Ngai Yin Yip and his team of environmental engineers at Columbia University think their alternative method—“temperature swing solvent extraction” (TSSE)—can fix the problems of leftover brine, in turn making the desalination process cleaner and more efficient. TSSE uses a solvent that reacts to inexpensive low-grade heat to extract freshwater as efficiently as RO or distillation at a fraction of the cost.

Another promising alternative as pioneered by Penn State engineer Bruce Logan and colleagues is called battery electrode deionization (BDI), in which salty water is routed into channels with electrodes designed to capture salt ions and divert freshwater and salt accordingly. BDI is still in the R&D phase, but researchers hope it can eventually become a useful alternative to reverse osmosis or distillation.
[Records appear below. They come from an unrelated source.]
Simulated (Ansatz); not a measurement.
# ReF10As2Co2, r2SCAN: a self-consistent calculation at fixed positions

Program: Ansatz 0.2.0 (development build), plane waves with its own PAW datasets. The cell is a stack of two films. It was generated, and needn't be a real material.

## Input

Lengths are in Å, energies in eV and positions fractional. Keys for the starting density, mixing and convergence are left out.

But even these alternatives may be less desirable than leaving ocean water alone and focusing instead on conservation and recycling of existing fresh water supplies. The non-profit Pacific Institute reports that stepping up conservation and efficiency measures already in place in water-wise regions like California could reduce annual water use in urban areas by as much as 57 percent. Meanwhile, recycling (and treating) freshwater and making a bigger effort to capture stormwater run-off could produce enough drinking water to quench Los Angeles’ thirst two times over.

Given the magnitude of the problem, we need to embrace all forms of increasing our supplies of freshwater, whether they involve old-school methods like recycling or new-fangled approaches like technology-enabled desalination.